More bad news for California bondholders. Pimco expects yields on California debt to return to their highs from the state’s fiscal crisis last summer, which would slam bond prices.
Credit default swaps have painted an ugly picture of credit deterioration as well:
Bloomberg: California’s credit default swaps, insurance contracts that are generally used to protect against default, have risen 97 per cent since late October to $314,000 to protect an investment in $10 million of bonds. The state has $73 billion of general obligation debt outstanding, according to Treasurer Bill Lockyer, who has repeatedly dismissed any suggestion the state may not make required payments.
A taxable California bond that matures in 2039 traded today for an average yield of 7.79 per cent in blocks of more than $1 million, the highest since Dec. 28, according to Municipal Securities Rulemaking Board data. That opened a gap of 3.15 percentage points between California’s bond and 30-year Treasuries, according to Bloomberg data.
Of course, one could buy these high-yielding securities on the belief that California won’t, politically, be allowed to default on its bonds. After all, much of the bonds are held by individuals, ie. voters.

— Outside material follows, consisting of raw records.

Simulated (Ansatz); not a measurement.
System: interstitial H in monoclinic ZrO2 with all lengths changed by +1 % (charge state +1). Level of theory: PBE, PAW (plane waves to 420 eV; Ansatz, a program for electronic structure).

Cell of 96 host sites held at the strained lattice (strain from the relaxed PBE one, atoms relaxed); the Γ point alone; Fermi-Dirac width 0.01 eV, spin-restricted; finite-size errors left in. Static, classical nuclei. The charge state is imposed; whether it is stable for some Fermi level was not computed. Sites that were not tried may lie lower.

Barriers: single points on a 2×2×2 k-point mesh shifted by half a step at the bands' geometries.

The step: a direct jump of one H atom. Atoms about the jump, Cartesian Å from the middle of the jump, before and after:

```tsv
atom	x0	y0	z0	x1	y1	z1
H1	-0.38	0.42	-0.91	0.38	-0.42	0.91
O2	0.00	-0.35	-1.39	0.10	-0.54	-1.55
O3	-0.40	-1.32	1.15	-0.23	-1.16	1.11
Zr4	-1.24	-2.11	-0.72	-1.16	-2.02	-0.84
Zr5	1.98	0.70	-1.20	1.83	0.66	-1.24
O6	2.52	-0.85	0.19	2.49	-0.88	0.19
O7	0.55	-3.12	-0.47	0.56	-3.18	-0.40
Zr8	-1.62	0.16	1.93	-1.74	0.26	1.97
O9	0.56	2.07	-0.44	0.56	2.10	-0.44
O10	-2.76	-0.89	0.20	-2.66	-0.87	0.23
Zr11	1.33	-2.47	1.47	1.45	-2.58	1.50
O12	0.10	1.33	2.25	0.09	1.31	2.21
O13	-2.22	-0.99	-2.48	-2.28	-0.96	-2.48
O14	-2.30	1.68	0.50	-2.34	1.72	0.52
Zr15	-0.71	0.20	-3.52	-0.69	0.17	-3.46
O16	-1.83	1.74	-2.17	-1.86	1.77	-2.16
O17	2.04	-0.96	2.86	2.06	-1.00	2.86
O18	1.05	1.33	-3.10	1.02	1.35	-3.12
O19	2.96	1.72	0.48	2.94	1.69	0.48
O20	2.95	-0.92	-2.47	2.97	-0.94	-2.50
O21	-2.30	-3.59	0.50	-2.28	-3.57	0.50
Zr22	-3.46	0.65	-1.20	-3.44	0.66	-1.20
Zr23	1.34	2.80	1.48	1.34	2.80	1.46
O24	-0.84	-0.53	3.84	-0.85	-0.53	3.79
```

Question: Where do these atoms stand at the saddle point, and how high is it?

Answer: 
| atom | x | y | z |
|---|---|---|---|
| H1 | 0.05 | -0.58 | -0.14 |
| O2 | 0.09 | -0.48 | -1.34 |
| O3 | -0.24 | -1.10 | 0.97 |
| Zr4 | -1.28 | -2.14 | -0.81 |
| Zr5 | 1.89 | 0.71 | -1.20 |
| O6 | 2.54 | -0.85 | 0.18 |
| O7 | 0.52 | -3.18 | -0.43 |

“California does have problems and some hard decisions to make, but defaulting on its debt is not a viable option,” Costas and Amoroso wrote. Even so, the negative news coming out of the state Capitol may lead the individual investors that Lockyer has relied on to buy much of the state’s debt to sell, Naehu said. As California sold more than $3.4 billion of bonds at the end of October, such buyers accounted for almost 72 per cent of the orders.
“The market is dominated by individual investors right now,” said Naehu. “Those investors have very little to go on and are subject to headline risk.”
One would imagine that a federal bailout is on the table as an ultimate backstop.